Pilate said unto them, Ye have a watch: go your way, make it as sure as ye can.
Verse 65. - Ye have a watch (ἔχετε κουστωδίαν, take a guard). Pilate answers briefly and haughtily, "Well, I give permission; do as you like; take a body of soldiers as a guard, and go your way." This last verb is imperative, so the former is most probably imperative also. If taken as indicative, the question arises - What guard had they? This is difficult to answer, unless, as Alford supposes, it may refer to some detachment placed at their disposal during the feast. But of this we know nothing historically. Make it as sure (ἀσφαλίσασθε, secure it for yourselves) as ye can; literally, as ye know how. Take any precaution you think fit to employ.

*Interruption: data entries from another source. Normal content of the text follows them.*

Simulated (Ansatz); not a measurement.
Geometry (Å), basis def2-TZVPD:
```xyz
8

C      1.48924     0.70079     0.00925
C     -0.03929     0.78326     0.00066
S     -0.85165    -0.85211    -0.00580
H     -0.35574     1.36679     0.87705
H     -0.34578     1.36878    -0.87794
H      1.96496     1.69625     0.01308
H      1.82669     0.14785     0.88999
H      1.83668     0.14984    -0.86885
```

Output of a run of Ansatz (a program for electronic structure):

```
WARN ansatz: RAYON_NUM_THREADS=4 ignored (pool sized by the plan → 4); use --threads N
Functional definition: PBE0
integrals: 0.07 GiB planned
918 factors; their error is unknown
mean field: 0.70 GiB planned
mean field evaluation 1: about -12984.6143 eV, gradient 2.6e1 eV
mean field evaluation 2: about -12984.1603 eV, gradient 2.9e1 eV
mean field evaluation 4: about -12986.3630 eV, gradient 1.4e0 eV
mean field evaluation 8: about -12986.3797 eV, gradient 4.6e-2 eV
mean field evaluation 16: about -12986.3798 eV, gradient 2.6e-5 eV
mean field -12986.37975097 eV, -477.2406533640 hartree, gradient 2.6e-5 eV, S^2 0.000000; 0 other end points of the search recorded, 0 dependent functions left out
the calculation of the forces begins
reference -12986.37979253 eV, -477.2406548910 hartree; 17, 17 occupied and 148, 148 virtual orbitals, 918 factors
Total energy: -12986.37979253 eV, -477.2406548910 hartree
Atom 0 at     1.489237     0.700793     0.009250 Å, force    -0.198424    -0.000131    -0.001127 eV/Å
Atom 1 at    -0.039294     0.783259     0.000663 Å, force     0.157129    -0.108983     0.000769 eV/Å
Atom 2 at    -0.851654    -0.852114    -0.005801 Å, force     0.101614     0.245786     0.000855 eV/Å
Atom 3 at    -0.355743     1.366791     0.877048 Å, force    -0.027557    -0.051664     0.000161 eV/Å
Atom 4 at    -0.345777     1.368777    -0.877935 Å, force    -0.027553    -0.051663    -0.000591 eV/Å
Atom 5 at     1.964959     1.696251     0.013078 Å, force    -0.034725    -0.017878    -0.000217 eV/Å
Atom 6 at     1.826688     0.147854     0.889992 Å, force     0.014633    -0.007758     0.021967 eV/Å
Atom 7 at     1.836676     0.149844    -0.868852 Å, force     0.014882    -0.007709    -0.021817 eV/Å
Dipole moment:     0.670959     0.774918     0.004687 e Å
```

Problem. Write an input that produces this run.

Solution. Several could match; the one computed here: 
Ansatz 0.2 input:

So they went, and made the sepulchre sure, sealing the stone, and setting a watch.
Verse 66. - So they (οἱ δὲ, and they) went. They left the procurator's presence, relieved at having gained their request and precluded all fear of collusion. Sealing the stone, and setting a watch (μετὰ τῆς κουστωδίας, with the watch; cum custodibus). The last words are variously rendered. Thus: "scaled the stone by means of the watch" (Alford); "scaling the stone, the guard being with them" (Revised Version); "as well as having the watch" (Webster and Wilkinson); "in concert with the guard" (Morison). This last expositor has best seized the complex notion contained in the evangelist's language: "They made the sepulchre sure by sealing the stone in concert with the guard (and thereafter leaving the guard to keep watch)." The stone was sealed probably in this manner: a cord was passed round the stone that closed the mouth of the sepulchre to the two sides of the entrance; this was scaled with wax or prepared clay in the centre and at the ends, so that the stone could not be removed without breaking the seals or the cord (comp. Daniel 6:17). Thus carefully did Christ's enemies obviate the possibility of any fraud or collusion; thus did they themselves prove unanswerably the truth and reality of the resurrection of that same Jesus whoso dead body they so carefully guarded. "Everywhere deceit recoils upon itself, and. against its will supports the truth. It was necessary for it to be believed that he died, and that he rose again, and that he was buried, and all these things are brought to pass by his enemies .... The proof of his resurrection has become incontrovertible by what ye [his enemies] have put forward. For because it was sealed, there was no unfair dealing. But if there was no unfair dealing, and the sepulchre was found empty, it is manifest that he is risen, plainly and incontrovertibly. Seest thou how even against their will they contend for the proof of the truth?" (St. Chrysostom, in loc.).